“Only by living absurdly is it possible to break out of this infinite absurdity.”
— Horacio Oliveira, from Julio Cortázar’s Hopscotch
Anarchy on the Métro
By Joel Bowman
Who are these people? Young. Old. White. Black. Ugly. Pretty. Prettier. And drunk too. Some of them are very drunk. Good for them…
I was aboard the Métro, riding from Basilique de Saint-Denis back to ‘the fifth,’ after dinner with some new friends. Paella and Beaujolais, in unequal portions. A warm night. The old carriage rattled along, screeching around corners and grinding to a halt at near-deserted platforms. I began to drift off, lulled into reverie by the swaying of the train and the white noise around us.
Who are these people? What are their dreams, their stories? Are they celebrating…or commiserating? What do they want? Will they ever get it?
A man to the left, mirrored in the window, was reading from a tattered novel. Everybody reads on the Métro in Paris, either from their smartphones or, as this gentleman was, old school-style. Paper. Ink. Other people’s dog-ears. An unknown name scrawled on the blank page, just before the acknowledgments. More unknown names, people we’ll never meet but who the author wished to thank. I recognized the title, La Peste. Camus. Probably every Frenchman has read it at least once.
Must read that book again. Add it to the list. Along with Bloom’s Western Canon. And the Loebs, green and red. And Les Belles Lettres. And…
Every few stations the man looked up, semi-confused.

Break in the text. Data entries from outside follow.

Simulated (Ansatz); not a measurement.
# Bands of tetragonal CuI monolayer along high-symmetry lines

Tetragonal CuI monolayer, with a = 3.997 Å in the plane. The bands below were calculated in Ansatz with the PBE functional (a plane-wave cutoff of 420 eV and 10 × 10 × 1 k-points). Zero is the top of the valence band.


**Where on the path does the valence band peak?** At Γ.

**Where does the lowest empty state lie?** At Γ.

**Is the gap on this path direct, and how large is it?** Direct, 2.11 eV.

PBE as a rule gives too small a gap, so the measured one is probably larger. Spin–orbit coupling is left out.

When was the last time a dead existentialist caused him to miss his stop?
Body by body, the carriage filled up. Soon the man disappeared, hidden behind the olive corduroy pants of another fellow and, occasionally, when the train veered right, by Mr. Corduroy’s wife’s dress. A maxi dress, they’re called. Perfect for concealing un étranger, on any train. Arms went up to the bars as more people pushed inside. The distance between the stations and passengers grew smaller by the stop. Several more languages boarded. Russians to our right. Arabic in front. A couple of colleagues, mid-twenties, conversed in snipped syllables, staccato-style over our shoulder. Our train. Babelfish in tunnels.
Must work harder on Spanish upon returning to Buenos Aires, Paris of the South.
Place de Clichy. On hobbled a woman bent by years, pushing a stroller full of plastic bags and socks and tissues and newspapers (not today’s) and an old shoe. A spritely teen, who sat down before seeing her, offered his seat. The old woman offered a newspaper. Not from the top of the pile, mind you, one hand-selected from the middle. The youth smiled and spent the rest of his journey entranced by events from around the world, as relayed by a jaded journalist meeting an October-the-somethingth deadline.
Who are these people? It’s chaos in here. Voluntary exchanges. Absurdist literature and editorial time travel. Anarchy…and on a public train!
Kisses. Two canoodling couples boarded at the same station. One couple pecking, sheepishly, hands touching furtively. The other pair more familiar. Tongue. French. Movies shot under soft lamplight on the Pont des Arts. The time-bent woman smiled at the lovers locked, remembering the movies, silent in black and white. Chautard, Desprès and her favorite, the piquant Bordoni. More people boarded at Saints Augustin and Philippe du Roule and at Miromesnil in between.
Where is that cafe in which Sartre wrote? And smoked. And wrote. Did he kiss de Beauvoir on the Métro? Old school-style?
Mr. and Mrs. Corduroy alighted at Champs Élysées Clemenceau. L’Étranger hadn’t (yet?) missed his stop. He and his dead existentialist sat there, positively engrossed in one and other. Then on hopped a man with burns on his face and an accordion on his belly.
Sings Piaf: Son homme est un artiste / C’est un drôle de petit gars / Un accordéoniste / Qui sait jouer la java…
The passengers, tight-pressed in hurtling carriage, listened and listed and swayed to the tunes filling the space between their weary bodies. A soundtrack for their stories, their embraces, their anachronistic opinion pages. For a sweet tune, the musician’s face appeared full and vital. Two or three gave money, but he thanked everyone just the same.
“Merci. Merci beaucoup. Merci.”
Then silence fell. Two gendarmes board at Invalides. Feet clad in jackboots. Strong jaws. Sidearms. Instruments of torture and pain. No smiles. Just badges. Fellow passengers look nervous, finding excuses to focus at their shoes and abstract points on the floor. The screeching of the train grows louder, violent. The gnashing of metal on metal. The Russians are quiet. The Arabs, too. L’Étranger closes Camus and stares past his reflection, out the window. The music is gone from the space between us. The air through which a bullet might fly hangs heavy instead. Violence, implied and real. And fear.
We aren’t due to change (to the 10) until Duroc. Three stops. What if…?
But Saint-François-Xavier arrives as our savior. Between Varenne and Duroc, his namesake platform shoulders our burden, delivering the gendarmes into the warm, fall night. Once again, peace and anarchy on the Métro.